"Food activist" Mark Winne claims that the United States has "two food systems-one for the poor and one for everyone else." He argues convincingly that the poor don't have access to affordable, nutritious food. He blames the food industry and government programs that benefit farmers more than the poor.
Winne offers a good description of many private and local programs that work, including food stamps for farmer's markets and community gardens. Ending corporate welfare for farmers could help. But Winne's heart is with more federal welfare "solutions," even though he knows that giveaways to the able-bodied create more problems: "The more you provide, the more demand there is."
If you delight in food, you'll probably enjoy this memoir focused on the people who transformed American cooking from its reliance on convenience to a new appreciation for fresh and ethnic fare. Although less well-known than Julia Child, Jones was the editor at Knopf who recognized the value of the manuscript that became Mastering the Art of French Cooking and launched Child to cooking fame.
Jones writes with real pleasure about food and describes in the process her childhood in New York and her life in Paris after graduating from college. Her publishing work has made it hard for Food Channel fans to imagine the vapid culinary world that she did so much to change.
This curious book is neither memoir nor cookbook, although it offers memories and recipes. Kirk writes evocatively about episodes from her life and accompanies them with recipes for foods from those periods, using the recipes to illustrate her memories. A reader might want to know more about her life, but Kirk chooses to focus on food.
She started cooking for her family when she was 9, so food played a prominent role whether visiting her Ozarks grandmother, working in a restaurant kitchen in Germany, or teaching in China. She learned about food's power as she tried to understand her neighbors and as she saw how food connected her to home.

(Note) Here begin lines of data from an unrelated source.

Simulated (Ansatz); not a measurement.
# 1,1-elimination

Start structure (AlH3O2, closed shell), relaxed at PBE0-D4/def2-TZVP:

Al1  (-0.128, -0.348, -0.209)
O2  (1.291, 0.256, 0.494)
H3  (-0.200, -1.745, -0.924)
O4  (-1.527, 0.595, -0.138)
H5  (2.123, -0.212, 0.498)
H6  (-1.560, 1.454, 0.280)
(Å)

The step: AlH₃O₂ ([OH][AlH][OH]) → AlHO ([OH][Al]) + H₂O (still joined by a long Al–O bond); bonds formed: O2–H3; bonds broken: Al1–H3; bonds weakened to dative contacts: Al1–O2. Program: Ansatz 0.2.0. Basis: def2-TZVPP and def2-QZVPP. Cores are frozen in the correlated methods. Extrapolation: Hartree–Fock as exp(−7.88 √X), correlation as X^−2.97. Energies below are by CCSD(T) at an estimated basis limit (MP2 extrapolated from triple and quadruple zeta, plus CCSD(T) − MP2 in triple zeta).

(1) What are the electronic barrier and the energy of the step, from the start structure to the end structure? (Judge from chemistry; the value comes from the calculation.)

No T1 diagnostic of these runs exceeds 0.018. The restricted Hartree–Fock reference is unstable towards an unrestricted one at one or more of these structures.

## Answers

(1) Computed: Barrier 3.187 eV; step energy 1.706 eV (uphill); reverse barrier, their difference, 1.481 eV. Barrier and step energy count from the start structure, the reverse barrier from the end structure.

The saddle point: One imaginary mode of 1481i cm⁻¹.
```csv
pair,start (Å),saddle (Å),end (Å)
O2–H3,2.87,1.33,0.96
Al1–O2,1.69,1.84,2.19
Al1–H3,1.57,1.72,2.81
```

Standage's short history of the world told through six dominant beverages-beer, wine, distilled spirits, coffee, tea, and Coca-Cola-shows how the use of each beverage led to social habits or reflected cultural values.
Since Standage has written a popular history he doesn't offer footnotes, which can be frustrating when he claims, without backup, that Egyptian pharoahs did not use slaves to build the pyramids but instead hired workers and paid them with beer. Nonetheless, the book has many interesting stories, including how grog (a combination of rum, lime juice, sugar, and water) saved the British navy from scurvy and gave it an advantage over the beer-drinking French navy.
Mort Zachter was 36 when he learned that his senile uncle Harry, now living with his parents in their small tenement in Brooklyn, was a multimillionaire. The news stunned Zachter because he had lived his whole life watching his two unmarried uncles work seven days a week at their day-old bread store in New York's Lower East Side, never taking a break-except Passover week each year-and living as though they were just getting by.
In Dough (University of Georgia, 2007), Zachter recounts memories of the bread store and life on the Lower East Side in the 1960s, together with earlier stories he'd heard from his parents. The bakery, founded by Zachter's grandparents, bought day-old bread from wholesalers and sold it retail. The uncles expected relatives, including Zachter's mother who gave up a teaching career to run the cash register, to work at the store and receive only bread or cake for payment.
Zachter never figures out the reason for his uncle's hoarding mentality, but determines not to make the same mistakes.